AT&T CEO Randall Stephenson reassured the public on Tuesday that AT&T is committed to keeping the Internet open.
Stephenson, who was answering a question posed by an equities analyst during the company's fourth-quarter conference call, said that AT&T has no plans to alter its service to capitalize on a federal appeals court's recent decision to repeal the Federal Communications Commission's Net neutrality rules.
The question comes almost two weeks after the DC Circuit court threw out the FCC's Open Internet rules, which were adopted in 2010. In its decision, the court said the FCC had the authority to create such rules, but because it had based the regulation on a shaky legal principle, it vacated the rules.

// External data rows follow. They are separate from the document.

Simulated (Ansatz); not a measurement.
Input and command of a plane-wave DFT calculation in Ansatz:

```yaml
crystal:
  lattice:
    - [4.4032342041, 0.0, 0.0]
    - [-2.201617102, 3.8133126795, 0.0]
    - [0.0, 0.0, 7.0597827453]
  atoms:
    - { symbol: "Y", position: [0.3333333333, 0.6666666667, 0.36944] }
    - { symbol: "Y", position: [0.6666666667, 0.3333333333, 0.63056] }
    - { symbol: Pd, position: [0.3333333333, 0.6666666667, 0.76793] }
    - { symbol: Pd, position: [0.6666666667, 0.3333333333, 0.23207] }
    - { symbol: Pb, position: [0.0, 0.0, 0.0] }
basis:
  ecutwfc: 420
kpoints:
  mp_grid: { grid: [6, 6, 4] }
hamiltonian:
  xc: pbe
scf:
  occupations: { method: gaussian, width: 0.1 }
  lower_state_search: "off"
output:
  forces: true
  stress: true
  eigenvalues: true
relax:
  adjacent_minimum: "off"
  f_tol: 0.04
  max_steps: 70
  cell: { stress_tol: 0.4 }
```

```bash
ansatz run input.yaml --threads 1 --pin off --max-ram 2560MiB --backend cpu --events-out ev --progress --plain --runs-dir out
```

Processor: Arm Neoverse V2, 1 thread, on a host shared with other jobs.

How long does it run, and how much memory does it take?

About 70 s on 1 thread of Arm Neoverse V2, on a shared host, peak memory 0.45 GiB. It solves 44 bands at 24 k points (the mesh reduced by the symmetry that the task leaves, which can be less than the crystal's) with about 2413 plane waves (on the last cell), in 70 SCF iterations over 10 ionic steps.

In the wake of the decision, Net neutrality supporters began sounding alarms about the potential harms that could befall the Internet if the FCC does not take action to fix its rules and put them in place. The primary concern is that the Internet will eventually succumb to the control of big broadband providers, such as AT&T, which control the infrastructure on which companies like Netflix and Google reach their users. Not only could AT&T and other broadband providers potentially block services that compete with their own similar services offered by these companies, but they could also charge these Internet companies priority access fees.
These so-called tiered services could destroy the openness of the Internet, critics warn. The result could mean fewer choices for consumers, as well as higher prices, and it might also lead to less innovation from startups that may not be able to afford to-pay-to-play.
The very notion of such an Internet where Internet companies would have to pay for access was first suggested by AT&T's former CEO Edward Whitacre in 2006. His comments back then essentially ignited the Net neutrality battle that has been raging ever since. Whitacre had been quoted in news reports as saying he didn't think companies, such as Google, should be given a "free ride" on his network. He ended up clarifying his position and stated that AT&T had no intention of making any content unavailable to consumers. Still, the idea of creating priority lanes on the Internet has lingered as a fear among Net neutrality supporters.
Stephenson, who took over from Whitacre in 2007, laughed when Whitacre's comments were brought up.
"The industry has come a long way since then," he said. "And in the last couple of years, the industry has worked and agreed to a framework for Net neutrality. So the court order really changed nothing."
He went on to say that AT&T is not changing how it operates in light of the court's decision to strike down the Net neutrality rules. And he said he doubts it will change how any other broadband providers operate.
He acknowledged that AT&T has introduced sponsored data plans. These are plans in which companies can pick up the tab for their users on the data they consume while using their services. AT&T introduced the concept of "sponsored data" for its wireless service at the Consumer Electronics Show earlier this month.
But he said he doesn't see this as a violation of the Open Internet.
"The 1-800 data plans allow companies to pay for customers to access content and the company pays the freight," he said. "I can't find how that violates Net neutrality."
Stephenson argued these plans are voluntary and allow AT&T wireless subscribers to access services without those services affecting their monthly data plans.
"Services like sponsored data will evolve overtime the same way that long distance grew and was scaled up," he said. "But I don't see the court ruling changing how we or anyone else operates."